Quality control has failed to keep pace with the growth of science.

Jerome Ravetz:

As noted already in the Guardian’s science pages, there is no lack of initiatives to tackle science’s crisis in all its aspects, from reproducibility to the abuse of metrics, to the problems of peer review. This gives good grounds for hope that the crisis will eventually be resolved, and that it will not become a general crisis of trust in science. Should that occur, and ‘science’ ceases to be a key cultural symbol of both truth and probity, along with material beneficence, then the consequences could be far-reaching. To that end, we should consider what lies behind the malpractices whose exposure has triggered the crisis over the last decade.

It is clear that a combination of circumstances can go far to explain what has gone wrong. Systems of controls and rewards that had evolved under earlier conditions have in many ways become counterproductive, producing perverse incentives that become increasingly difficult for scientists to withstand. Our present problems can be explained partly by the transformation from the ‘little science’ of the past to the ‘big science’ or ‘industrialised science’ of the present. But this explanation raises a problem: if the corrupting pressures are the result of the structural conditions of contemporary science, can they be nullified in the absence of a significant change in those conditions?

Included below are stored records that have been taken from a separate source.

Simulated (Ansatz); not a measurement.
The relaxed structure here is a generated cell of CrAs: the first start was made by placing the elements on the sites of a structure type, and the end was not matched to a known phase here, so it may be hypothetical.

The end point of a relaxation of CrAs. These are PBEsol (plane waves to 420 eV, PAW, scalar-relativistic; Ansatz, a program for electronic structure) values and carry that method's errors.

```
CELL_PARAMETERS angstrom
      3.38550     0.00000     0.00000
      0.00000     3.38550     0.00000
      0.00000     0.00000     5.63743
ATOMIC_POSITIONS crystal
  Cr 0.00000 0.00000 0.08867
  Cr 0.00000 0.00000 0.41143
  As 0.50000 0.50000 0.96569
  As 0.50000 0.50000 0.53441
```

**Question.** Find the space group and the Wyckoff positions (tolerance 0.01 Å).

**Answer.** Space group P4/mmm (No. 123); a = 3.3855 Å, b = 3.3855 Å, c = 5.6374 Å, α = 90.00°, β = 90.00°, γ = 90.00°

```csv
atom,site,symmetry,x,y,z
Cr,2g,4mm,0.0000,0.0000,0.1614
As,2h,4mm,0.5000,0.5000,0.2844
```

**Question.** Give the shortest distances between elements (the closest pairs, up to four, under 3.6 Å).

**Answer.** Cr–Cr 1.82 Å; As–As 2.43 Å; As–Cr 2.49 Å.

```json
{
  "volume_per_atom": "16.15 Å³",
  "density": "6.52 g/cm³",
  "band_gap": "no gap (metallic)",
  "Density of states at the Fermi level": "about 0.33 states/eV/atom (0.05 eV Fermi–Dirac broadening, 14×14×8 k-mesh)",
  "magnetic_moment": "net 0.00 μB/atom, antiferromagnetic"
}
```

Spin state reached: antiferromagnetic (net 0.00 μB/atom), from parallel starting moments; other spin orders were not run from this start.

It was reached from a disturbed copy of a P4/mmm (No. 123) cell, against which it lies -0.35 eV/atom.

We should explore how these new conditions lead to these new pressures. There are two familiar qualitative aspects of the steady quantitative growth of the scientific enterprise. The first is the loss of ‘Gemeinschaft’, where all communities and sub-communities have become so large that personal acquaintance no longer dominates in the professional relationships. The old informal systems of rewards and sanctions are no longer effective. Under the new ‘Gesellschaft’ conditions, such intimate tasks of governance must be made ‘objective’. Ironically, applying a ‘scientific’ methodology to the tasks of governance of science leads directly to corruption, since any such system can be gamed. Allied to that development is a second one, the hugely increased capital-intensity of science, so that the typical context of discovery is no longer the scientist with his test-tube, but a large lab with division of labour on an industrial scale. In the absence of the discipline of customers for a product (however corrupted that might be), there is nothing to ensure quality control except those informal systems that are already obsolete.